Constitution Day was celebrated in a special way in Tulsa when 67 people from other nations became U.S. citizens last week.
The naturalization ceremony in the U.S. District Court, Northern District of Oklahoma was the second within two days. Earlier, 49 people became new citizens.
Chief U.S. District Judge Gregory K. Frizzell noted the anniversary as he welcomed the candidates and their families to the fourth-floor courtroom.
“This is a big day for all of us,” he said, “particularly for those about to become citizens, their families and friends. Each of us in this court consider it to be a special privilege to be in this court, to be part of this occasion.”
“This is a happy day,” Brenda Schwartz, citizenship and immigration services representative, told the 67 people about to become U.S. citizens prior to the start of the ceremony.
Somber faces among the candidates indicated they were apprehensive about the upcoming proceedings.
Schwartz told the soon-to-be citizens that while she had been strict in the assembly room, that everyone could relax “and smile” because this was their day. She reminded the candidates that they had to take the oath saying “So Help Me God” after it had been read by Frizzell and Congressman Jim Bridenstine.
She encouraged the candidates to smile and wave to their family members when they stood as their country of origin was called.
Following the ceremony the new citizens were urged to register to vote because the time was short and the cutoff date was Oct. 14 to vote in the Nov. 8 election.
Meanwhile, Ruby Shadley sang “God Bless America” and “The Star Spangled Banner” during the ceremony. The 2015 Union High School graduate is attending The American Musical and Dramatic Academy in New York City and recently played the lead role of Laurie in Theatre Tulsa’s production of “Oklahoma.”
Booker Gillespie, who has sung at previous naturalization ceremonies, heard Shadley sing and encouraged her to be part of the special ceremony.
Bridenstine, sitting next to Frizzell, told how he became aware of the freedoms that U.S. citizens experience in 2001 as a young U.S. Navy officer when he was assigned to temporary duty in South Korea.
He visited the DMZ (Demilitarized Zone) at Panmunjong dividing North Korea and South Korea saw what appeared to be a prosperous city near the border.

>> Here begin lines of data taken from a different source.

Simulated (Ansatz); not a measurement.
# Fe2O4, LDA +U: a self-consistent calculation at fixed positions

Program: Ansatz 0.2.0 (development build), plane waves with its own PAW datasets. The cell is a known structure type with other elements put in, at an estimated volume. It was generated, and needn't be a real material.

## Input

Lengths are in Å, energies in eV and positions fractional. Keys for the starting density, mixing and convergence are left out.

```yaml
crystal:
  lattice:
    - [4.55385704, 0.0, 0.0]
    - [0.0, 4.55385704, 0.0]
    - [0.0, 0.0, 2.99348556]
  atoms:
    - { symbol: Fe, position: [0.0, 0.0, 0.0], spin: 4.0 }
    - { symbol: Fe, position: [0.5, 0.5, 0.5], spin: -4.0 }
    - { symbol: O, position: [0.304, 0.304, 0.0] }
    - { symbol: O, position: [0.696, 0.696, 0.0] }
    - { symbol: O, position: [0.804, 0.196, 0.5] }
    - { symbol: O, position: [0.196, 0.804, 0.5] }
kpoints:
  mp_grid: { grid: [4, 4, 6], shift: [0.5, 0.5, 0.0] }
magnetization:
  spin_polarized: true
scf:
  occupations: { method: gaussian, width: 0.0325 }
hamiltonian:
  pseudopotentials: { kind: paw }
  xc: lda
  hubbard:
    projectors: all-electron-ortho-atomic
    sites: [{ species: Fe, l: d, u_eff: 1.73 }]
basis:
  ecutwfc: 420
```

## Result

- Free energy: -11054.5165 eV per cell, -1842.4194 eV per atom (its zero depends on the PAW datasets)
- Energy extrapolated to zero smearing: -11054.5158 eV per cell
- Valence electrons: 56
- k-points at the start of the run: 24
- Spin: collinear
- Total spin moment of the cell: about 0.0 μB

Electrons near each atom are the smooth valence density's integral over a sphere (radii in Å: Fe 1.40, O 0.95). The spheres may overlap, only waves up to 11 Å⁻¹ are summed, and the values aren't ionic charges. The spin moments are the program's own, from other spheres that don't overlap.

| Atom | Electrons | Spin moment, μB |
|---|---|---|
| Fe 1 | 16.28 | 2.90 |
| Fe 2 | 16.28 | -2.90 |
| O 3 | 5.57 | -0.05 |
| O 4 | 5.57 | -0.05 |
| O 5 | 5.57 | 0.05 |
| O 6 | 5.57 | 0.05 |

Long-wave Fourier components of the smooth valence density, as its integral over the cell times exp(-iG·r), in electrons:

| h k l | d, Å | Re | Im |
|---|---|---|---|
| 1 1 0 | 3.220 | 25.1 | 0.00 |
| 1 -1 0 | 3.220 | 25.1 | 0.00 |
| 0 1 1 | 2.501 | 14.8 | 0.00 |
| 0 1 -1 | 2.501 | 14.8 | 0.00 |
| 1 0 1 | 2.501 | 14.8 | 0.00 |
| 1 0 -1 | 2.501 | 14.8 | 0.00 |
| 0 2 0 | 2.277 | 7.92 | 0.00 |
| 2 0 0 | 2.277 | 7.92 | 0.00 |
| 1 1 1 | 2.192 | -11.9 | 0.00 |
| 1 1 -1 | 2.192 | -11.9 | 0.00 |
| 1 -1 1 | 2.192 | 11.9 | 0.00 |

But it was through a Japanese soldier that Bridenstine learned that it was a propaganda city; there were no windows or doors on the buildings. It was an attempt to entice South Koreans and others to come to the North and “the land of opportunity.”
This was at a time when 5 percent of the population was starving, he said. They also had a billboard that proclaimed “Our generals are better than yours.”
“I don’t fight for generals,” Bridenstine said. “I fight to support the U.S. Constitution, the Bill of Rights and the liberty to voice my opinion through the ballot box.”
Frizzell noted the inscription on the U.S. dollar bill reads E Pluribus Unum — out of many, one — and that it applies to everyone. All are equally protected under the law.
“My sixth great-grandfather fled Scotland to escape Cromwell and found a land where he could be free and worship as he wanted,” he said.
Lisa Parsons, from Canada, said she has lived in the U.S. for 11 years and this country “feels like home.” She attended the University of Tulsa College of Law and works for the Paladin Land Group.
Robert Vandommelen, from Holland, has been in the U.S. since 1970. Friends encouraged him to apply for citizenship, and Vandommelen, now retired, had worked as a chef in the Old Georgia Room at Hotel Phillips in Bartlesville.
Dung Thi Mi Nguyen, from Vietnam, and her husband, Tan, own Model Nails in Tulsa. Owning a business is a freedom that she has wanted.
“I love this country and want to be here the rest of my life,” she said.
Large numbers of people from Burma and Mexico were among the new citizens.